Room

Having been overlooked as a nominee for her role in Short Term 12 in one of the most puzzling Academy Award oversights of recent times, Brie Larson delivers another stunning performance in this latest effort from Irish director Lenny Abrahamson. Having delivered the divisive but utterly wonderful Frank in 2014, Abrahamson’s next production was always going to garner plenty of attention and with Room he has  delivered another unique, powerful and highly accomplished piece of cinematic art. The narrative premise of Room – a young woman snatched off the street, kept hostage and subjected to all manner of degradations – has been told a thousand times before. However, whereas such a story almost always unfolds from the perspective of the kidnapper and/or those involved in efforts to locate the victim – Abrahamson takes a different tack here in that we learn very little about the how the kidnap was orchestrated, the culprit or the impact her disappearance had on family and friends; the entire story is told from the perspective of Joy Newsome (Larson) and her 5-year-old son Jack (Jacob Tremblay).

Room poster

The first half of the film chronicles their day-to-day existence ensconced in a fortified windowless shed in a suburban backyard. The result of one of the innumerable rapes that Joy continues to endure at the hands of her captor, Jack has little understanding of what exists in the world beyond their prison. The day-to-day routine within this tiny cell is fascinating as Joy manipulates the space and the meagre possessions they have to make each day meaningful. The subtleties in Larson’s portrayal here are something special as we feel the angst and heartache of her predicament amidst her never-ending efforts to keep Jack stimulated, both physically and psychologically. Like any child his age, he has a boundless energy that pushes Joy to the brink on more than one occasion. It is a fascinating relationship in the most unimaginable of circumstances. The only other person with whom Joy has any contact is Old Nick (Sean Bridgers) the man responsible for all that she has endured and whose visits bring a diminishing supply of food and other essentials.

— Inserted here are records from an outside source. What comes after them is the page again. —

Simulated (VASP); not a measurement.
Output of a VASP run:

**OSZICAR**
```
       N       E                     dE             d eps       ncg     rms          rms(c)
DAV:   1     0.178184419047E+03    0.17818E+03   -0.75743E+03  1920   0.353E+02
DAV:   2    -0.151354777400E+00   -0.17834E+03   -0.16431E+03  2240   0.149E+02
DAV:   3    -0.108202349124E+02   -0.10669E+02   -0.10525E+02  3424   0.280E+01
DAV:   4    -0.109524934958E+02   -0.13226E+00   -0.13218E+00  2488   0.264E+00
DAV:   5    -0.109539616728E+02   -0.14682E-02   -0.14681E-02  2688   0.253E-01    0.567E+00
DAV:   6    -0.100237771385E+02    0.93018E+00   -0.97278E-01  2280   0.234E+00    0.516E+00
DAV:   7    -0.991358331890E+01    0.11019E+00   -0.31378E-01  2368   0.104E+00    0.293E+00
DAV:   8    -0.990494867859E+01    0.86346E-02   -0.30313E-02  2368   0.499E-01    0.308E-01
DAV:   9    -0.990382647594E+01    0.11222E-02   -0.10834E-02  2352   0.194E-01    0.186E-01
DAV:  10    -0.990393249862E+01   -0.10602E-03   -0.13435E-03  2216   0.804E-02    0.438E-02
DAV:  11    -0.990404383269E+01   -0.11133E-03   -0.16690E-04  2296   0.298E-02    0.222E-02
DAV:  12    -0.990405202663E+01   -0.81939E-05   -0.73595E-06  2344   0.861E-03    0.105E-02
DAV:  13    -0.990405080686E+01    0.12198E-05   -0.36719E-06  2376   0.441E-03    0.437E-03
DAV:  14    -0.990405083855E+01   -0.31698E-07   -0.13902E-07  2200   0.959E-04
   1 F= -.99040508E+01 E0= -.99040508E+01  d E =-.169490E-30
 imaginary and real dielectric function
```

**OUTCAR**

Once Joy and Jack find themselves free from their confinement, their release brings a whole new set of problems, not the least of which is Jack’s psychological and physiological incompatibility with a world he never knew existed. New characters enter the fray at this point, namely Joy’s parents Nancy (Joan Allen) and Robert (William H Macy) and Nancy’s new husband Leo (Tom McCamus). In fact, it is Robert’s reaction to Jack and his sudden and unexplained disappearance from the story that is perhaps the film’s only sour note. Abrahamson spends scant time on the efforts to locate and arrest Old Nick, preferring instead to chronicle the contrasting experiences of our two protagonists in their efforts to adapt to life on the outside. As Jack slowly learns to engage with the world around him, Joy struggles to find her feet and descends into a maelstrom of self-loathing and despair. Whilst Tremblay is somewhat shrill in the scenes within the titular room and his voice-over is grating, he really shines in the quieter moments that follow his escape as he comes to terms with his new existence; experiencing so much for the first time.

Room 1

The work of cinematographer Danny Cohen in capturing the action within the room is remarkable. You are always conscious of the confines of the space, yet the judicious use of camera placement and angles brings a new perspective to the room with each sequence. Adapted by Emma Donoghue from her own book that, presumably, draws from several real-life crimes, Room is an emotionally wrenching drama that captures the intense complexity of the bond between mother and child in the most extraordinary of circumstances. However, as Jack becomes less reliant on his mother, develops relationships with others and adjusts to the new-found freedoms of life in the world, Joy struggles to find her purpose. Jack had been her sole focus for so long that she feels her very reason for existing has been taken from her. It is unusual for a film to linger on the longer-term repercussions for those freed from such an ordeal because these movies generally end at the point where their release is secured and everybody lives happily ever after. As such, this is a powerful portrayal of post-traumatic stress courtesy of Abrahamson’s compassionate yet candid approach to the material and an impeccable performance of raw honesty from Larson.